A Night to Remember

★★★★½
A Night to Remember

I don’t think there’s anything unfair in comparing James Cameron’s sappy 1997 opus Titanic to the 1958 film about the same event, A Night to Remember, in part because (according to IMDb) Cameron only embarked on his project after seeing this film; as a result, “ideas, plot lines, conversations and characters” were lifted straight from this movie to suit Cameron’s purposes. I don’t think the two movies are trying to accomplish fundamentally different goals, either. Yes, it’s true that Titanic is shown largely through the eyes of a cloying mismatched romantic pairing, whereas A Night to Remember has no true single protagonist – the closest we get is Second Officer Charles Lightoller (Kenneth More), who by virtue of being the most level-headed during the catastrophe seems to hold not just the passengers, but the whole movie together. Still, both movies are essentially attempting to tell the story of the famed ship’s sinking in a visceral manner, putting us on board the ocean-liner and feeling the terror as the boat slowly, slowly slips beneath the waves. Save for the one’s emphasis on teenage romance, the scope of both films is roughly the same. I’m saying all this to aver that the films are similar enough that I can hold them up and compare them side by side without doing either a disservice. I want to make sure the statement to follow will–ahem–hold water, so to speak.

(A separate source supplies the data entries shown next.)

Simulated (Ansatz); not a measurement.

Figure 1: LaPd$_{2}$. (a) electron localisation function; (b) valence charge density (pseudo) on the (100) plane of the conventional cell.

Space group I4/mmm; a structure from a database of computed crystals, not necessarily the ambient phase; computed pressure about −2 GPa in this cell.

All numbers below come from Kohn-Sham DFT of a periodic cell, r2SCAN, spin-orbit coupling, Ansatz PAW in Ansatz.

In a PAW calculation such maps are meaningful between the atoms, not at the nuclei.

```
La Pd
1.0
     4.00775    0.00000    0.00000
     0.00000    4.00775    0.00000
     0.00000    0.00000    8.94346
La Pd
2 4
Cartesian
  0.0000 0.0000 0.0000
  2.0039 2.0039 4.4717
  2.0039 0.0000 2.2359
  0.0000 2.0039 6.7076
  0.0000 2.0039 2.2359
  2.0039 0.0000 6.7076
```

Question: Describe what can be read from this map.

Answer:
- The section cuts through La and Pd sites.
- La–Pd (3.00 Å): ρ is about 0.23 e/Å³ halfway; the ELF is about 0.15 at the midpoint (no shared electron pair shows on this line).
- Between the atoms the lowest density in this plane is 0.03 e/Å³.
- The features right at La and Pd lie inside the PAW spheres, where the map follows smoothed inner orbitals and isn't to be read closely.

A Night to Remember is a thousand times better than Titanic.

Unlike Cameron’s film, here there are no villains. Even Bruce Ismay, the co-owner of the shipping line which owned the Titanic who snuck onto a lifeboat to avoid becoming one of the 1500 casualties of the disaster, cannot be faulted entirely for the decision. Yes, there’s more honor in staying aboard to let others flee, and it’s tempting to see his “fault” in the many deaths from the sinking. But godssake, he’s just a man – even if he were responsible for the dearth of lifeboats, he did not cause the accident, and apparently under-equipping ships was standard operating procedure at the time. Other regular men are shown just as eager to save their own lives at the expense of others; e.g. those sailors in lifeboats who refused to return for victims screaming for help in the freezing water for fear that the clamor to get to safety would risk capsizing their vessels,  or the men who stand huddled on the hull of an overturned lifeboat, batting away desperate survivors with oars to keep them from weighing down their raft. No doubt the selflessness of somebody like Lightoller is extraordinarily admirable, but there is no shame in attempting to preserve one’s own life. Such actions are properly viewed as shocking, but it would be cruel to consider them cowardice.

But it’s not just the human touch that A Night to Remember adds where its progeny tended toward a movie quote-unquote “cinematic” vision that makes it something special. There’s an intensity here that doesn’t require people jumping off the deck and slamming into the propellors, or daring dives through underwater portions of the ship. One of the brightest spots here, even though we know it’s futile, is the repeated firing of flares into the sky as the Titanic sinks, in an effort to get assistance from a ship just ten miles away. The grim look on the faces of the Titanic’s crew each time they look longingly at the unmoving ship on the horizon, it’s devastating. It doesn’t require some big action sequence, all it requires it the combination of the knowledge that most everybody on the Titanic is doomed and the gut-wrenching feeling of knowing that safety is essentially a mirage. Or take, as another example, the wireless operator who initially sees the iceberg’s impact as an inconvenience – complaining that a delay in the trip will keep he and his partner up all night sending messages out about it – but as the severity of the situation becomes clear, turns to frantically sending out S.O.S. to anyone within earshot. When the captain comes down to tell him that the ship’s lost, that it’s every-man-for-himself at this point, the wireless operator nods, then returns to beeping out frantically for assistance. It’s quite moving.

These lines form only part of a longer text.